A Little Rock, Arkansas, developer said Tuesday he and his family has pledged $300,000 to Lt. Gov. Bill Halter's push to get state lottery proposed on the 2008 general election ballot.
John Bailey, owner of Bailey Properties, said he was willing to help finance a campaign for a proposed constitutional amendment because he believes a state lottery with all of the money going into college scholarships, would benefit the state and its economy.
"I just think it's a great idea," Bailey said, adding that he believes voters should have the opportunity to vote on the issue.
The announcement came as the proposal by Lt. Gov. Bill Halter is being rewritten to overcome drafting deficiencies the attorney general cited last week in rejecting the measure's popular name and ballot title.
Certification by Attorney General Dustin McDaniel is a prerequisite to beginning a petition drive to gather the signatures needed to place the measure on the ballot.
Many people across the state do not have the financial means to attend college on their own and need some assistance, Bailey said Monday.
"I know in my head and my heart that when Arkansas provides more scholarships through this initiative we will see more Arkansans achieve their full potential," he said.
Halter, who pledged to support a lottery amendment during his successful campaign for office last year but failed to win legislative support during this year's regular session, praised Bailey and his family for pledging financial support for a ballot initiative campaign.

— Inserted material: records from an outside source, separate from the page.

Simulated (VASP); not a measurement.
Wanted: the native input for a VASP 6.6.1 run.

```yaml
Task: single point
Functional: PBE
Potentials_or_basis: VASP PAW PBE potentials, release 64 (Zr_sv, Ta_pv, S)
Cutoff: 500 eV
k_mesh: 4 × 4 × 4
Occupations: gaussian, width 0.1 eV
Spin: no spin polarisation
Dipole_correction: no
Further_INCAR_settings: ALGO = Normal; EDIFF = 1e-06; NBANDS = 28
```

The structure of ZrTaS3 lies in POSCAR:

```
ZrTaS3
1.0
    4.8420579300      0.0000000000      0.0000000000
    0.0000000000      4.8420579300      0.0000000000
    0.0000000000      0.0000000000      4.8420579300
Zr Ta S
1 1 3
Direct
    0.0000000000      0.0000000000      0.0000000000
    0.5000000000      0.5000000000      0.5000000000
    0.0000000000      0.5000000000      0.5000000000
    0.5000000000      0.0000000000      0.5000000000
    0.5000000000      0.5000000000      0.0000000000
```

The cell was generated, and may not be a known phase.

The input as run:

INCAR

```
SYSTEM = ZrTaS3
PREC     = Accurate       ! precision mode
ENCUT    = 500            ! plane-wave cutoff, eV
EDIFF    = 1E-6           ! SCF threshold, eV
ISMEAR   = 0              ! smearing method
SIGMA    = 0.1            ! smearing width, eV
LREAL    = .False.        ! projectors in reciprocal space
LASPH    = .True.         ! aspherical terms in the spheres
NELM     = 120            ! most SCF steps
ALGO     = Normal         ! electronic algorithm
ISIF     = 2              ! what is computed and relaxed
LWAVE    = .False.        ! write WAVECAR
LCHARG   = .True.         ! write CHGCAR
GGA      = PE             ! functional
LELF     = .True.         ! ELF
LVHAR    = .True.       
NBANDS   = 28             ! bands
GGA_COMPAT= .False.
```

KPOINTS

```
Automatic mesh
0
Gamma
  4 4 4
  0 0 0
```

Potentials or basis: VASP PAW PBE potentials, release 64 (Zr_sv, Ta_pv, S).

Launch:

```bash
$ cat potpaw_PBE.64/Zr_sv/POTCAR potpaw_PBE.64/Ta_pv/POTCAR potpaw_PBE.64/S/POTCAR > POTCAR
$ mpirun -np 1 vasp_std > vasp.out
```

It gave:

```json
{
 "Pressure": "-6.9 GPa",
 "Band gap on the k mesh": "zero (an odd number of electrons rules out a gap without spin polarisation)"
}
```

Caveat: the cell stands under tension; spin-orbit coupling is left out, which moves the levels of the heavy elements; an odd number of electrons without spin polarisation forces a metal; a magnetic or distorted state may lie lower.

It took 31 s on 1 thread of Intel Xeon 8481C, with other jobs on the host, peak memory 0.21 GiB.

"They have made an extraordinary commitment ... to let Arkansas voters decide for themselves whether to allow a scholarship lottery in the state of Arkansas," Halter said.
The lieutenant governor has estimated a state lottery would generate $100 million annually for scholarships. His proposed constitutional amendment would place the money in a trust for scholarships for Arkansans to attend colleges and universities in the state.
Last week, McDaniel wrote that the measure "is silent with respect to the management of such funds" and is unclear about who could receive the scholarships.
Halter said Tuesday the measure was being rewritten to address McDaniel's concerns and would be resubmitted.
If the measure is certified by the attorney general, Halter and supporters of the proposal would have until July 7, 2008, to collect 77,468 signatures of registered voters — 10 percent of the votes in the 2006 gubernatorial election — to place it on the general election ballot.
Larry Page, executive director of the Arkansas Faith and Ethics Council, one of the organizations opposing the lottery proposal, said the $300,000 pledge is not a concern.
"This is nothing new," he said. "We have campaigned against gambling before when those campaigns had a lot more money than we did. It's a classic grassroots intensity campaign that we do versus high intensity, high-funded campaigns."